EW YORK -- They are voters Hillary Rodham Clinton should own, but doesn't.

Voters like Karen Barth - mid-40s, Jewish, Harvard MBA, an ''independent with Democratic leanings'' who ''detests'' much of Mayor Rudolph W. Giuliani's ''value system.''

Yet Barth is undecided in the year's hottest US Senate race - a race about to get even hotter as Clinton plans, finally and officially, to announce her candidacy today.

Wilda Hess and Robin Gelburd should also be Hillary enthusiasts. Both of them are lawyers who voted for Clinton's husband twice, and who view Giuliani as a ''brusque'' man who ''carries a grudge.''

But they, too, don't know whose lever they will pull come November.

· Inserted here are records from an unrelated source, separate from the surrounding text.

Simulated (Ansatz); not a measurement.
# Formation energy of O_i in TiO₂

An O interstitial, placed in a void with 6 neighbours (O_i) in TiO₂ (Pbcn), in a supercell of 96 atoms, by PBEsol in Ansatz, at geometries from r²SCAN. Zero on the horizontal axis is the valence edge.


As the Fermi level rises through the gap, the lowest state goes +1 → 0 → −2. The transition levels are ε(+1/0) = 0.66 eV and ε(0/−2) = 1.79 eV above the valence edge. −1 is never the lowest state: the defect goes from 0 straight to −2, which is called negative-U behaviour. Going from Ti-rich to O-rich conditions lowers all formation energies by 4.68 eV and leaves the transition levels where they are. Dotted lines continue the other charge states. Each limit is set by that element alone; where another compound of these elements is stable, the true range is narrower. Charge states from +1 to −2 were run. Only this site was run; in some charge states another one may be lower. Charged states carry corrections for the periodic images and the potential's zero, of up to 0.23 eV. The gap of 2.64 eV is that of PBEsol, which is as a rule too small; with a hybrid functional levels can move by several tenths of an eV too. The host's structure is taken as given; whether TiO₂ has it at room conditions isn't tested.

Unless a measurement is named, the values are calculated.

And then there's Lenore Portnoy, a former teacher who has voted Democratic in nearly every election since John F. Kennedy, and who fears that Giuliani wants to ''wreck the public schools.''

Still, Portnoy wavers.

With Clinton scheduled to launch her campaign today in a packed auditorium at the State University of New York/Purchase, near her new Westchester County home, many Democrats voice concern that she has not yet captured her most natural constituents: independents, Jews, and especially women.

The hesitation of women is striking. A year ago, when she first contemplated running for the Senate seat, polls showed her outgunning Giuliani among women by 20 percent. Now, the two are tied. Among white women, one poll suggests, Giuliani may be 18 points ahead.

None of this means her candidacy is doomed before it formally gets underway. The polls are inconclusive, although they generally put Giuliani six or seven points ahead. And of course there are 10 months before the first vote is cast.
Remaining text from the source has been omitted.